I was an insignificant face in a large crowd at Tuesday's memorial service for Joe Frank Jones at Barton College.
As mourners offered eloquent elegies to the former Barton College philosophy professor, who had died suddenly last week a few years after leaving Barton for Radford College in the Virginia mountains, I thought back to my first long conversation with Joe. We knew each other from Barton events, such as Friends of Hackney Library dinners, where we would talk cordially about all manner of things. Joe was an extrovert who reveled in conversations and discussions and could talk knowledgeably about almost any subject.
One day he called me up and wanted to talk about a column I had written for the newspaper. Unsure what he had in mind or whether this would be another of the haranguing criticisms that anyone who writes for the news media has to face from time to time, I accepted the invitation, and we agreed to meet in the afternoon at the cozy old Starbucks on West Nash Street.
Cordially, with no hint of anger or disrespect, Joe challenged my opinion expressed in the column about the new wave of aggressive atheism that I had seen in newspaper and magazine articles and in popular books. I objected to the implication of some atheists that anyone who believed in God was delusional or scientifically and historically ignorant.
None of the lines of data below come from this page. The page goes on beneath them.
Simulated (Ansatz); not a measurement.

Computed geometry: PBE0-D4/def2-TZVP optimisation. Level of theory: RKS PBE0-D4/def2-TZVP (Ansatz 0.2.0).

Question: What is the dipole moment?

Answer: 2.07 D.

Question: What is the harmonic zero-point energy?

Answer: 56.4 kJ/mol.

Joe had inferred that I was one of those Christians who look with disdain and condemnation at anyone who is not a devout, in-your-face Christian and who doesn't profess certainty about who is and is not going to heaven. I convinced him that I was not condemning anyone and acknowledged that I had no information about who was and wasn't "right with God." I would not critique someone else's religiosity and would respect their values and moral standards.
Our conversation wandered all over from there. Joe talked about his experience as an irresponsible teenager and his stint in the Air Force and his graduate degrees. I told him about my quandary as I neared college graduation holding a low draft number that virtually guaranteed my induction into the horrors of Vietnam. I told him how I opted for a Coast Guard enlistment and the positive aspects of my time in the service. We discovered we were only months apart in age and had many similar experiences.
At no point was the conversation angry or testy. No one raised his voice. We talked quietly and sipped coffee as we found common ground and greater mutual respect.
That conversation affirmed the tributes in Tuesday's memorial service eulogies. Joe was a man of extraordinarily diverse interests and knowledge who loved thoughtful conversation and debate. He also loved people and had a way of making them love him in return.
I have missed seeing Joe and Polly since they pulled up roots and moved to the Virginia mountains, often posting pictures of their hikes along grand mountain trails. Tuesday's service gave all of us a chance to think back on those wonderful conversations that each of us had, once or often, with Joe.